Hazard
Lindenmayer Fractals December 26, 2016
(def canvas (atom nil))
(defn coords [cmds]
(loop [cmds cmds
[x y :as loc] [0 0]
dir 180
pts [[0 0]]]
(if (seq cmds)
(let [[cmd & params] (first cmds)
remaining (rest cmds)]
(condp = cmd
:forward (let [dist (first params)
radians (* dir js/Math.PI (/ 180))
loc' [(+ x (* dist (js/Math.sin radians)))
(+ y (* dist (js/Math.cos radians)))]]
(recur remaining loc' dir (conj pts loc')))
:turn (recur remaining loc (- dir (first params)) pts)))
pts)))
(def extent (juxt #(apply min %) #(apply max %)))

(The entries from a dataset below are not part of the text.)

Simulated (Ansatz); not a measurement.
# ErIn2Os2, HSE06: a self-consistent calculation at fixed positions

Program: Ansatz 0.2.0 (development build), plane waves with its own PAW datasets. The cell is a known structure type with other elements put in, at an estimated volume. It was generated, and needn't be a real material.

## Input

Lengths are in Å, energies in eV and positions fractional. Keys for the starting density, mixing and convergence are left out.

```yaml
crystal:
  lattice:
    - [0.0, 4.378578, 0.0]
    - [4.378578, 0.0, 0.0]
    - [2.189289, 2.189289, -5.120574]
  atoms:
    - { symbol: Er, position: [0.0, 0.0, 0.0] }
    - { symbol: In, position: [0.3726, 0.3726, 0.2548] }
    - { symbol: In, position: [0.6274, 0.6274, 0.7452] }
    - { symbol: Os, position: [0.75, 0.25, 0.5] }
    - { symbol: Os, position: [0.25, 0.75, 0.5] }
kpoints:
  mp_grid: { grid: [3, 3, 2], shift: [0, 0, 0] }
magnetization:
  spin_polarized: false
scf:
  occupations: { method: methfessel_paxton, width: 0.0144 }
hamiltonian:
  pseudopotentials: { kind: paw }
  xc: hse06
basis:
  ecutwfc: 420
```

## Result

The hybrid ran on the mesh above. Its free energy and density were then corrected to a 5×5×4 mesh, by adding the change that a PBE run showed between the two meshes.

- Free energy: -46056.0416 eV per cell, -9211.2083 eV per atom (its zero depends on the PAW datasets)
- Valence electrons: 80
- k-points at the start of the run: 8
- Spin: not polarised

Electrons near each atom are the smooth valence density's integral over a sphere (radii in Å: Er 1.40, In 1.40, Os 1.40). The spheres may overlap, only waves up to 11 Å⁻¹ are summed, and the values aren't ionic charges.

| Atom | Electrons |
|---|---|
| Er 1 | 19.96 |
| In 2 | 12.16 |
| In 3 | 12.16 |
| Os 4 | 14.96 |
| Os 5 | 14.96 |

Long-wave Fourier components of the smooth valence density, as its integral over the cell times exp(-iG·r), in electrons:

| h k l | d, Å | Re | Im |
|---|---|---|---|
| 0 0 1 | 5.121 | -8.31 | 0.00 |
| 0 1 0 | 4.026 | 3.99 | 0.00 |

(defn middle [width [left right]]
(- (/ (- width (- right left)) 2) left))
(defn draw [cmds]
(let [canvas (js/document.getElementById @canvas)
ctx (.getContext canvas "2d")
w (.-width canvas)
h (.-height canvas)
pts (coords cmds)
[left right] (extent (map first pts))
[bottom top] (extent (map second pts))
sx (middle w [left right])
sy (middle h [bottom top])]
(.clearRect ctx 0 0 w h)
(set! (.-fillStyle ctx) "lightgray")
(.beginPath ctx)
(let [[x y] (first pts)]
(.ellipse ctx (+ sx x) (+ sy y) 5 5 0 0 (* 2 js/Math.PI)))
(.fill ctx)
(set! (.-strokeStyle ctx) "black")
(set! (.-lineWidth ctx) 2)
(.beginPath ctx)
(let [[x y] (first pts)]
(.moveTo ctx (+ sx x) (+ sy y)))
(doseq [[x y] (rest pts)]
(.lineTo ctx (+ sx x) (+ sy y)))
(.stroke ctx)))
(defn koch-snowflake [step rule turn-angle depth]
(if (pos? depth)
(let [left [[:turn (- 360 turn-angle)]]
right [[:turn turn-angle]]
f (koch-snowflake step :f turn-angle (dec depth))]
(condp = rule
:a (concat f right right f right right f)
:f (concat f left f right right f left f)))
[[:forward step]]))
(draw (koch-snowflake 10 :a 60 4))
Season’s greetings! Today I’m playing with turtle graphics, Lindenmayer systems, and fractals.
Turtle graphics takes its name from the physical metaphor of a turtle crawling forward, turning, crawling, and leaving a trail behind it. I’ve implemented a simple turtle graphics system using two commands:
[:forward X]
move the turtleX
units in whatever direction it’s facing[:turn X]
turns the turtleX
degrees clockwise
Here’s how to draw a rectangle. The gray dot marks where the turtle started:
(draw [[:forward 75]
[:turn 90]
[:forward 150]
[:turn 90]
[:forward 75]
[:turn 90]
[:forward 150]])
A Lindenmayer system is a formal grammar for recursively producing some output. We’ll use L-systems to produce turtle graphics commands that draw fractals. The recursive nature of L-systems makes them well-suited to describing self-similar fractals.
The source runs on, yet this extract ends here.